A hundred years after the island’s first ethnic riot and thirty years after its worst, Sri Lanka should have learnt its lessons and be mindful of the risk of the rebirth of past riots. Not at all. The country, especially the Rajapaksa government and its advisors seem to have learnt nothing from and forgotten everything about our past burdens.  In February this year, Dr. Amir Ali, academic and economic historian who has written a comprehensive account of the causes and consequences of the 1915 riots, issued the warning that “the spectre of 1915 is looming large on the horizon,” and posed the question: “Is the country marching backwards?”  Dr. Ali sees strong parallels in what he calls the Islamophobia that led to the 1915 riots and the new phobia that is being fomented by organizations such as the Jathika Hela Urumaya (JHU) and its offshoot, the Bodu Bala Sena (BBS).

The significance of 1983

Last year, journalist Latheef Farook asked: “Is Sri Lanka heading towards another July ’83”?, this time targeting the Muslims.  Although, thank God, nothing as catastrophic as July 1983 has happened in 2013, some pro-government commentators are worrisomely trying to diminish the significance of July 1983, even if they cannot plausibly deny it. This is a new and disturbing development. One of the arguments appears to be that there have been worse killings and destruction in other months and other years after July 1983, and involving members of other communities and not just the Tamils who were victimized in July 1983, so why should July 1983 be singled out as the worst catastrophe, or destabilizing watershed?
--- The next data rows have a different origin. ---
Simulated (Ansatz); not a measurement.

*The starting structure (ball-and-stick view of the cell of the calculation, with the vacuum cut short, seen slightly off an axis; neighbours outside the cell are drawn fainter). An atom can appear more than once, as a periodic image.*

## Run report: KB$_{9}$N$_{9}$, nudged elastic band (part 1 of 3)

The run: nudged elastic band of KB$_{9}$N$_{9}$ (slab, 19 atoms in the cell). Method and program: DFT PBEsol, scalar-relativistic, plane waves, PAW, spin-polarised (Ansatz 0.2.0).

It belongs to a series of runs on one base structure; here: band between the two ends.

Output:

One simple answer is that many things in Sri Lanka changed from what they were before July 1983 to what they became after July 1983. The same cannot be said of another month or year either before July 1983, or after it.  For many Tamils, everything changed from what was before July 1983 to what became after July 1983. For others, the changes were not as radical, or dramatic. True enough, life changed radically and dramatically for every victim – Sinhalese, Muslim, or Tamil – of war and violence that came after July 1983.  But all of them were triggered by July 1983, they were the aftermaths of July 1983.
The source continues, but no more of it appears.